Comment by freetime2

Comment by freetime2 13 hours ago

15 replies

Yup if you really need to be off grid in a climate that has cold, cloudy, snowy winters, you’re probably going to need a generator that runs on fossil fuels. For everyone else, use the grid.

mnw21cam 13 hours ago

Agreed. You can increasingly over-provision the solar generation to reduce the proportion of time when you will need a fossil fuel generator or grid input, and install lots of battery to allow the system to smooth over multiple dull days. But chasing that 100% is going to be very expensive, and at some point it'll be much cheaper to have a fossil fuel generator that you need to run 1% of the time.

  • mrexroad 9 hours ago

    Yeah, w/o grid fallback, I’d much rather aim for 98-99% w/ solar and have an alternate source to close gap, rather than aim for “five 9s” on solar+batt. It’d take a lot to talk me out of a multi-source approach.

jcalvinowens 9 hours ago

It's uncommon, but a wind generator can help a lot: in some climates, cloudy days tend to be windy days. Not really practical in a city though.

  • mauvehaus 7 hours ago

    The AMC White Mountain huts have been doing this for years. The croo don't tend to maintain the systems, so I've never gotten a sense for what their storage capacity, generating capacity, and loads look like, but from a visitor perspective, the system works well.

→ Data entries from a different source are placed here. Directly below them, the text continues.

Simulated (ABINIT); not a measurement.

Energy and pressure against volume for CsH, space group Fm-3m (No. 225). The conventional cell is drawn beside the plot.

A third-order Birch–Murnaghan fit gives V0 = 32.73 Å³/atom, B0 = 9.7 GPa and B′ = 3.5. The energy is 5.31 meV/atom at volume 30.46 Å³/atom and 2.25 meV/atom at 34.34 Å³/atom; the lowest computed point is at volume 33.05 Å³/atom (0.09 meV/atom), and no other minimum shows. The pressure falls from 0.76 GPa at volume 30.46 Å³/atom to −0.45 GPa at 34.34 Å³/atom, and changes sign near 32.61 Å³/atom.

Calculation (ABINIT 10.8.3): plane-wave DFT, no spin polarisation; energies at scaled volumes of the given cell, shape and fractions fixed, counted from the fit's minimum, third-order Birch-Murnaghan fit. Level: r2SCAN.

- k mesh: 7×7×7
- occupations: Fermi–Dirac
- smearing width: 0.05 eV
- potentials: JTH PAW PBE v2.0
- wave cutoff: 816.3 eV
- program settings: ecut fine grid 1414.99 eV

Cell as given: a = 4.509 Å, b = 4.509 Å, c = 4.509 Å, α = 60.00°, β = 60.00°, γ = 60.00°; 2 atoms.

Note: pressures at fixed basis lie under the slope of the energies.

    Reportedly, even the fairy stout wind turbines they use up there have short, brutal lives. I heard the story of a croo that had to lasso/tangle/jam the blades of theirs in a storm because it lost the ability to control its speed and the alternative was letting it overspeed and possibly tear itself apart. They aren't large in diameter, but at the speeds they turn even in normal conditions up there, catastrophic failure could be really bad.

tim333 7 hours ago

There's the passive haus highly insulated stuff. Guess that might work?

  • dzhiurgis 6 hours ago

    If you wanna spend 2-3x more, yes. Otherwise solar or grid battery is cheaper.

    • tenuousemphasis 2 hours ago

      Try 30-50% more.

      It's so obviously better to reduce your need for heating and cooling than it is to increase your panel. battery, and HVAC size.

      • dzhiurgis an hour ago

        30-50% over 500k build is 10x more than 10k solar or 5k worth of batteries.

        I've just setup electrical heating for my bedroom (HA PID sensor). Uses about 450KWh - $90 NZD worth of grid power per winter. Heat pump would take 20+ years to pay itself. Double glazing probably 30-40 years.

        To make same amount of solar power per year I need a single $130 NZD panel.

rr808 3 hours ago

Wood burner is the best companion imho.

madaxe_again 12 hours ago

Or you find somewhere with terrain amenable to hydropower. It’s how we bridge the gap in the winter.